Only five short years ago, Governor Dannel Malloy touted a new initiative from the Department of Economic and Community Development, in which the state forked over $5 million to a financial company to move from White Plains to Greenwich — all in the name of job creation.
“Fifth Street’s move strengthens Connecticut’s competitive position in this global industry and demonstrates that Connecticut continues to be a preferred destination for firms that could locate their business almost anywhere,” Malloy crowed.
The deal provided a $1 million grant from the state to FSC CT, Inc., which was an administrator to a suite of other companies with “Fifth Street” in their names. In return for moving their operations from New York to Connecticut — bringing along 50 jobs with a promise to create about 50 more — the DECD promised $500,000 for job training and another $500,000 for the installation of a renewable energy system at their new offices.
The DECD also provided a $4 million loan for FSC CT to purchase those new offices. If FSC CT hit certain “hiring milestones,” then up to $3 million of the loan could be forgiven.
$5 million of taxpayer money and only $1 million had to be paid back to bring a Wall Street firm to Connecticut. It seemed like a great deal.
Until it wasn’t.
In October 2014, Tannenbaum went public with an IPO for Fifth Street Asset Management, a company which in turn invested in two other publicly traded companies he also started, Fifth Street Finance (FSC) and Fifth Street Floating Rate Corp. (FSFR). Both FSC and FSFR were business development companies (BDCs), financial instruments that offer loans to small and mid-sized businesses.
If they meet certain requirements, BDCs pay minimal or no corporate income tax. However, they are required to distribute a minimum of 90 percent of their income to shareholders as dividends, making them desirable securities for investors.
In return for managing the assets of FSC and FSFR, FSAM received fees from both companies. The more loans the BDCs made, the more interest they generated and the more they paid in fees to FSAM. FSC paid $106 million in 2013 alone.

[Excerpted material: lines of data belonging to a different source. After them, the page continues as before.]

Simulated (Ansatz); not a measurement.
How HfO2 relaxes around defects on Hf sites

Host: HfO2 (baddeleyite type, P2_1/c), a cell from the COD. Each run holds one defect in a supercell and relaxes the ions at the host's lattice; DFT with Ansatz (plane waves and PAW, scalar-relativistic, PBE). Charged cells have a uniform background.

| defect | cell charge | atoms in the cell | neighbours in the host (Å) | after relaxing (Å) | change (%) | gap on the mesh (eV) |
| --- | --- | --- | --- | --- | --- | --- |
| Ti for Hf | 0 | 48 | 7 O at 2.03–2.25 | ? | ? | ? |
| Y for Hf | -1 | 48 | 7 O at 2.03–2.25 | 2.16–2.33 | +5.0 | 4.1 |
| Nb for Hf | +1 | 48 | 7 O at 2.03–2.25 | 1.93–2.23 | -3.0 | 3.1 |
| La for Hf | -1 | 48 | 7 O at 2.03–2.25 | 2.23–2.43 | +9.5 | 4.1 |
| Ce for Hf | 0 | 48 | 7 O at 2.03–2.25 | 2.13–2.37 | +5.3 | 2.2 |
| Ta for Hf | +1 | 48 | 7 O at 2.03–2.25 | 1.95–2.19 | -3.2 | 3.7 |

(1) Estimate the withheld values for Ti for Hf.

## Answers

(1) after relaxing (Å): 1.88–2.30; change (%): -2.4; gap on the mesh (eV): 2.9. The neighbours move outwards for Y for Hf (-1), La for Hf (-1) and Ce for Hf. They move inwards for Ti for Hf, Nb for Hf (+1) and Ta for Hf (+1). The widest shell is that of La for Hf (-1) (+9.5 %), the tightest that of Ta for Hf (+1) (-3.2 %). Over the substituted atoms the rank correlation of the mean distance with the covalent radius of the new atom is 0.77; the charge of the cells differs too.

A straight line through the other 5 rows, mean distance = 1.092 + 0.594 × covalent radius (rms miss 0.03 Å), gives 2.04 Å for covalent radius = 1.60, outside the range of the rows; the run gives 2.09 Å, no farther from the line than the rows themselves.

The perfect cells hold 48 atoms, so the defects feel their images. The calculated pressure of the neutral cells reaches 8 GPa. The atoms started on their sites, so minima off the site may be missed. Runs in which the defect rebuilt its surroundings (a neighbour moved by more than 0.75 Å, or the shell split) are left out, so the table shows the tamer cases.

On the eve of the IPO, Tannenbaum owned 94 percent of FSAM, raising the value of his shares to $684 million once it went public.
Yet not long after the IPO, FSC revealed that many of its loans to businesses were considered nonaccrual loans, meaning they couldn’t generate interest because the borrowers hadn’t been paying them back and were in danger of default. On top of that, FSC had been overpaying fees to FSAM.
Shareholders accused Tannenbaum of mismanaging the BDCs to inflate the price of FSAM’s stock. Shares nose-dived. Meanwhile, both FSC and FSFR cut the amount of dividends they paid their shareholders. The debacle culminated in a host of lawsuits against Tannenbaum as well as an SEC investigation.
Using insurance money, Fifth Street settled the lawsuits out of court. FSAM was eventually dissolved, and the two BDCs sold to Los Angeles-based Oaktree Capital Management.
So what happened to the money the DECD gave to Tannenbaum?
According to Jim Watson, spokesman for the DECD, $2 million of the original $4 million loan was forgiven in 2016 because FSC CT hit some of its employment targets. Between December 2014 and November 2015, FSC CT averaged 77 employees, which met the requirements for forgiveness.
FSC CT was unavailable to comment on the number of workers it currently employs.
Meanwhile, FSC CT is paying back the remainder of the loan to the state of Connecticut. As of June 1, they’ve paid $207,712 in principal, $355,465 in interest, and $1,497 in late fees for a total of $564,674. Watson said the payments are up to date.
As for the $1 million grant, Watson said that it — as well as all other financial issues related to FSC CT — are under review by their compliance office, and he couldn’t comment on whether that amount will ever be refunded to the state.